The Government want to be certain the sale proceeds, thought to be £2.5 billion, go to support humanitarian causes in Ukraine.
By 11pm on Tuesday night the Government had reached a position where it felt it could issue a licence permitting the sale of the west London club to a consortium led by American businessman Todd Boehly, a move which helps to secure the Blues’ future and effectively help them return to business as usual after months in limbo.
The deal has been one of the most complex in the history of sport, following the Government decision to freeze the assets of the Blues’ Russian owner Roman Abramovich in March over his alleged links to the country’s president Vladimir Putin, who ordered the invasion of Ukraine.
Key to the Government’s decision to approve the sale late on Tuesday night were the receipt of assurances that no sanctioned individuals, including Abramovich, would benefit from the sale proceeds.
The Government expects the funds, understood to be £2.5billion, to clear into a UK bank account in the coming days, at which point they will be frozen. PA understands that onward movement of funds from that account will be subject to the issuing of a further licence.

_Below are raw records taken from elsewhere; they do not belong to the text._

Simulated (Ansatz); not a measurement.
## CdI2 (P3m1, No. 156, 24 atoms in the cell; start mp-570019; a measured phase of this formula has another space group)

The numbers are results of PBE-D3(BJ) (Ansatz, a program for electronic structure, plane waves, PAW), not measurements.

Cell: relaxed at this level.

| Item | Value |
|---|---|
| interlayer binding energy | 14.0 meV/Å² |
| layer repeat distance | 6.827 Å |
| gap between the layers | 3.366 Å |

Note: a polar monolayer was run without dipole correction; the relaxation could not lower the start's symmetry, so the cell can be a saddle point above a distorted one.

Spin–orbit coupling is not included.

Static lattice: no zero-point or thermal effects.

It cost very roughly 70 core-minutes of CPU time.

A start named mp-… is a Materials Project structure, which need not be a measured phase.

A spokesperson for Abramovich said earlier this month that an independently-managed foundation was being set up to oversee the proceeds of sale. It has since been confirmed that Mike Penrose, a former executive director of Unicef UK, is helping to establish the foundation.
The Government will want further details of the foundation’s plans and governance procedures, to ensure they offer it and the Charity Commission sufficient ongoing oversight of its activities.
The Government will not countenance any of the proceeds being used to support the Russian war effort in any way, or any sanctioned individuals.
Owing to Abramovich holding Portuguese citizenship, the British government had to provide assurances to that country’s leadership regarding the arrangements it had made for the sale proceeds, as well as the European Union which has imposed its own sanctions on Abramovich.
Culture Secretary Nadine Dorries tweeted on Wednesday morning: “Given the sanctions we placed on those linked to Putin and the bloody invasion of Ukraine, the long-term future of the club can only be secured under a new owner.
“We are satisfied the proceeds of the sale will not benefit Roman Abramovich or other sanctioned individuals. I want to thank everyone, especially officials who’ve worked tirelessly to keep the club playing and enable this sale, protecting fans and the wider football community.”
Sports Minister Nigel Huddleston said he was “confident of a bright future” for Chelsea under the club’s new owners.
Chelsea had been operating under a special Government licence after Abramovich’s UK assets were frozen, which was due to expire on May 31.
Earlier this month, the deal seemed close to collapse over concerns proceeds would not reach good causes as promised.
Abramovich, who bought Chelsea in 2003, denied he had asked for his £1.5bn loan to the club be repaid when the sale was concluded.
The takeover will see Los Angeles Dodgers co-owner Boehly become Chelsea’s controlling owner, even though California investment firm Clearlake Capital will assume the majority shareholding. It is reported they plan to invest £1.75bn into the club, placing the overall takeover value at £4.25bn.
The Premier League announced on Tuesday evening that it had approved the sale and that its owners’ and directors’ test had been applied to all prospective directors.
Once Boehly’s takeover is completed, the Blues will be able to return to business as usual – and there will be no time to lose in reconfiguring the playing squad.
Thomas Tuchel’s side, who won the Champions League last season, finished third in the Premier League – 19 points adrift of champions Manchester City – and were beaten by Liverpool in the finals of the FA Cup and Carabao Cup.
The German manager is set to lose key defenders Antonio Rudiger and Andreas Christensen on free transfers to Real Madrid and Barcelona respectively.
Sir Martin Broughton, whose own consortium was shortlisted in the bidding process, wished the Boehly group well.
“I want to thank the members of my consortium for their professionalism and commitment to putting together our bid,” Broughton said in a statement released to the PA news agency.
“All any of us want is the very best future for Chelsea Football Club, the fans, the players and our community.
“I will remain a Chelsea fan for the rest of my life and wish the new owners the best of luck.”